The Salion case-study paper discusses the introduction of software product lines to a small startup organisation, creating a new product for a new market. This posts takes a quick look at it.
A big distinction is made between proactive and reactive approaches. Proactive being trying to cover all your bases up front, and reactive being only incorporating variability when it arises. Reactive is essentially agile for product lines.
Salion had one product to begin with, and this original product served as the core assets for the product line as a whole. They had, at the start, “a product line with one product.” So a lot of what would traditionally be domain engineering and big design up front was pretty taken care of by already having made one app for one customer. They used customisation and refactoring to find emerging abstractions as new customers came on board.
They also removed the idea of doing domain engineering and application engineering as two separate stages. It’s all just one thing, with a bunch of different products being pulled together from their core assets.
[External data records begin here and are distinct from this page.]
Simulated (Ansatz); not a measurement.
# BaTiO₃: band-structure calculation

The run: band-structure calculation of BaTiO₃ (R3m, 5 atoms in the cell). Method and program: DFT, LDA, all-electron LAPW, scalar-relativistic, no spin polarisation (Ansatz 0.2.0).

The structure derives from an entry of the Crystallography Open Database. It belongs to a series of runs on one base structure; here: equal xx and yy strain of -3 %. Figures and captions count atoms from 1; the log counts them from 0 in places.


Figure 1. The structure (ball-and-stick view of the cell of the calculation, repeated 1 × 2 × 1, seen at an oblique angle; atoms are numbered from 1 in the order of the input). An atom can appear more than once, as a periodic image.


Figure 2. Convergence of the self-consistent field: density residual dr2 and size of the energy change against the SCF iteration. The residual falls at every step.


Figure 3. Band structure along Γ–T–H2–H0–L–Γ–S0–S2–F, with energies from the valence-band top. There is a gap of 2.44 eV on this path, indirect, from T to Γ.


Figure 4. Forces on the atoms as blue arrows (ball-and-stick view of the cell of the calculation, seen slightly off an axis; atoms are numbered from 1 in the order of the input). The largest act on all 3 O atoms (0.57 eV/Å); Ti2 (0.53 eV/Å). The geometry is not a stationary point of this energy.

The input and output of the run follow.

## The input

They say lessons learned were that a component based architecture and smart deployment strategy are useful. All products in the product line can always be automatically “manufactured”, or generated, from the evolving core asset base. This to me sounds similar to continuous delivery, just of multiple products based on different configurations.
Salion made the transition to a software product line approach in 2 person-months, and apparently has maintained 90-day time-to-market deployments for new customers. They made use of BigLever Gears software for their SPLE bits and pieces.
So in a nutshell
An agile approach to SPLE worked for these guys, who were a small startup at the time.